More than eighty years ago, Harvard began what has been called “the most comprehensive longitudinal study on adult development.” And, amazingly, the study continues today. Its overall conclusion is simple and yet challenging to achieve: “Good relationships keep us happier and healthier.”
The study makes three major points:
► Social connections are really good for our health and well-being.
► It’s the quality, not the quantity, of our close relationships that matters most.
► Good relationships protect both our bodies and our brains.
Perhaps that’s why:
► Gallup poses the question of whether “I have a best friend at work” in its Q12 Employee Engagement Survey.

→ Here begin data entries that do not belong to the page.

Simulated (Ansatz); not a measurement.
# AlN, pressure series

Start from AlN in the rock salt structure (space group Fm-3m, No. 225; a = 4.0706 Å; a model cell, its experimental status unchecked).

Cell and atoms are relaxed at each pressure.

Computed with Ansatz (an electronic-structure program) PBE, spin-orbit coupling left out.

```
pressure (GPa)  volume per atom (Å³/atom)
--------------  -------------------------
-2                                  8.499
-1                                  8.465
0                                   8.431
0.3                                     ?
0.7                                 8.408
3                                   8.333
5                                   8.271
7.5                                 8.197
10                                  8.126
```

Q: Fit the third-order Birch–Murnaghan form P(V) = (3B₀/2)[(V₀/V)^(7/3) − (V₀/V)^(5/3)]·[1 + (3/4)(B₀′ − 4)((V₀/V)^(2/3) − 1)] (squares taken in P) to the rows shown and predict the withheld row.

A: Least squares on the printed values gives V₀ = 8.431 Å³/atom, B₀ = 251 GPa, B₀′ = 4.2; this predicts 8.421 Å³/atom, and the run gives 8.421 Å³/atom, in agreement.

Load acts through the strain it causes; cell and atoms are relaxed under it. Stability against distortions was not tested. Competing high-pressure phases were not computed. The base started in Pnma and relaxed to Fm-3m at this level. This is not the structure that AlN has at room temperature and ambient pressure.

► A ten-year research study showed that “as much as 35% of the variability in discretionary performance of employees is a result of their manager’s style and behavior.”
► A Fortune 100 company found that employees who felt their boss showed “genuine interest and concern for their well-being” had engagement levels 30+ percentage points higher than their counterparts.
► Research has found that our brains work better when we feel positive. So, important things in business such as creativity, decision-making abilities, and fewer errors (by staying more focused) are affected by our feelings.
► People stay where they are happy and have higher levels of attendance.
Which leads me to a practical question:
What can businesses proactively do to promote professional, quality relations in the workplace? I’m suggesting things well beyond the traditional boilerplate statements many organizations make about harassment, diversity and inclusion.
Below is a quick Internal Quality Relations (IQR) Assessment I use with clients. Please score each question with either a 3 (very consistent); a 2 (inconsistent); or a 1 (very inconsistent). In our organization, internal quality relations (IQRs) are critical to our success, so we:
► Highlight these desired behaviors by living our values.
►Review our spans of control (supervisor-to-employee ratios) to allow time to build quality relations.
► Clarify specific expectations for both leaders and employees.
► Hold everyone accountable for building and maintaining internal quality relations.
► Proactively address destructive relations in the workplace.
► Monitor key internal relations using different assessment tools.Teach everyone effective ways
► Include their importance in our orientation and onboarding.
► Teach everyone effective ways to handle differences of opinion and resolve disagreements.
► Conduct ongoing cross-functional teams to minimize silo thinking and limited relations.
► Hold networking activities so employees can easily connect with others outside their workgroup.
Select people (new hires and internal promotions) who exhibit strong relationship-building skills and get results.
► Factor relationship-building behaviors into recognition and reward activities.
Next Steps. For items above that you rated 3, how do you leverage those behaviors? For items you rated 2 or 1, start by picking one item to proactively address over the next 30 days, an item that would significantly impact relationships in your workplace.
When relationships are nonexistent, unsure, tense, or broken, many employees will react with unproductive behaviors:
► Closing off real dialog
► Overreacting to feedback
► Second-guessing decisions
► Resisting change
► Overstepping boundaries
► Manipulating information and situations
► Blaming others
It’s impossible to keep 100 percent of employees happy all the time, but enabling sincere, honest, trusting relationships can make a huge competitive difference. Let’s remember that the opposite of “relationship” is division, dispute, dissension, disengagement, and even divorce (leaving). And, in life and work, rules without relationships equals resistance. Can your organization afford the waste of time, money, and human capability created by poor internal relations? Good relationships don’t just happen. Isn’t it time to be proactive and address them?